Russian Resource Grammar 20110615

This is the first public release of the Russian Resource Grammar
(RRG), an HPSG for Russian developed at the DFKI Language Technology
Lab and Saarland University, Saarbrücken, Germany since 2009. The main
developers of the grammar are Tania Avgustinova and Yi Zhang.  The
development was partially supported by the DFG funded Cluster of
Excellence on "Multimodal Computing and Interaction" and Saarland
University.

The grammar is released under the LGPL-LR, a version of the LGPL
adapted for linguistic resources. See license.txt for details.

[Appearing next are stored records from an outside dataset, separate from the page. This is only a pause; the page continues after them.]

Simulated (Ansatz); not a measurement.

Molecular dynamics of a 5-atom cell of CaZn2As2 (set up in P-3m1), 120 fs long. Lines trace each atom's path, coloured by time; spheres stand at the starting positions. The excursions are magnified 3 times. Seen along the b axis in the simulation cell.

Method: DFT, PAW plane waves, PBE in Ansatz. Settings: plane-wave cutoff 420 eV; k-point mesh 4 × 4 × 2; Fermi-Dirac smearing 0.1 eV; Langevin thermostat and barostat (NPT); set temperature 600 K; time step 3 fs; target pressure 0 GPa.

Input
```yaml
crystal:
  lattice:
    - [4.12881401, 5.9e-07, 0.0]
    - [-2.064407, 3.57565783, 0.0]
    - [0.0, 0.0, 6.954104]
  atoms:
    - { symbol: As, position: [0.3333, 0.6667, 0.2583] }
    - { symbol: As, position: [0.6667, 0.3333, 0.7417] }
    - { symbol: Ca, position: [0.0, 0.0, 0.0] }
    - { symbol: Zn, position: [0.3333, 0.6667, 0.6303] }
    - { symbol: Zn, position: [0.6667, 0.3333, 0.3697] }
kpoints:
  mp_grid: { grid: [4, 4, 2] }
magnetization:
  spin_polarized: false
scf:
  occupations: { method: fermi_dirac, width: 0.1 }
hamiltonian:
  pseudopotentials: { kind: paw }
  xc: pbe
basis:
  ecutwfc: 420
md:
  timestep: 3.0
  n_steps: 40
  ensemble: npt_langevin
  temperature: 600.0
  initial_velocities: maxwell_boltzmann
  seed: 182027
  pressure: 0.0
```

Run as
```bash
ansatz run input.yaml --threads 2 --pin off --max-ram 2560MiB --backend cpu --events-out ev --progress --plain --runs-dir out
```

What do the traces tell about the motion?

The grammar aims for broad coverage and precise analysis of Russian
mainly in the framework of HPSG, but also incorporating the general
cross-Slavic view as shown by the three-layer design: matrix.tdl,
slavic.tdl and russian.tdl.

Relevant publications to this release of the grammar are:

T.Avgustinova and Y.Zhang (2010) Conversion of a Russian dependency
treebank into HPSG derivations. Proceedings of the 9th International
Workshop on Treebanks and Linguistic Theories (TLT'9), Tartu, Estonia

T.Avgustinova and Y.Zhang (2009) Exploiting the Russian National
Corpus in the Development of a Russian Resource Grammar. Adaptation of
Language Resources and Technology to New Domains at the RANLP 2009
Conference, Borovets, Bulgaria

T.Avgustinova and Y.Zhang (2009) Parallel Grammar Engineering for
Slavic Languages. Workshop on Grammar Engineering Across Frameworks at
the ACL/IJCNLP 2009 Conference, Singapore


The grammar uses UTF-8 and Cyrillics for the lexicon encoding. The LUI
interface cannot display Cyrillic fonts properly. Use
(lkb::lui-shutdown) to switch back to the LKB CLIM interface.

The handling of morphology is currently achieved with an external
morphological analyzer (mystem,
http://company.yandex.ru/technology/mystem/) interfaced to LKB through
SPPP (http://wiki.delph-in.net/moin/LkbSppp).  A perl integration
script is developed to send the surface words to mystem, map the
morphological tags to the corresponding inflectional rules, and
package the results in the SPPP XML format. The script also handles
the necessary conversion of encoding. Mystem is using windows-1251
instead of UTF-8 for its I/O. The mapping rules between the mystem
tags and the inflectional lexical rules are defined in the file
mystem/mystem.mapping.

The integration works fine for both interactive parsing with LKB and
the profile processing in TSDB. However, due to the mono-directional
nature of mystem and SPPP mechanism, we can not generate inflected
words at the moment.

In the long run, we hope to replace the module to allow for
bidirectional processing. But in the meantime, mystem serves as
interim solution.

In using the mystem, we have noticed several problems with this
external morphological analyzer. For instance, numerous wrong analyses
are generated for nominative pronouns я(I-nom) and он(HE-nom).

For debugging purpose, one can print the variable
lkb::*sppp-input-buffer* from the LKB/CL prompt to see the actual
mystem analysis.



Last Modified: 2011-06-17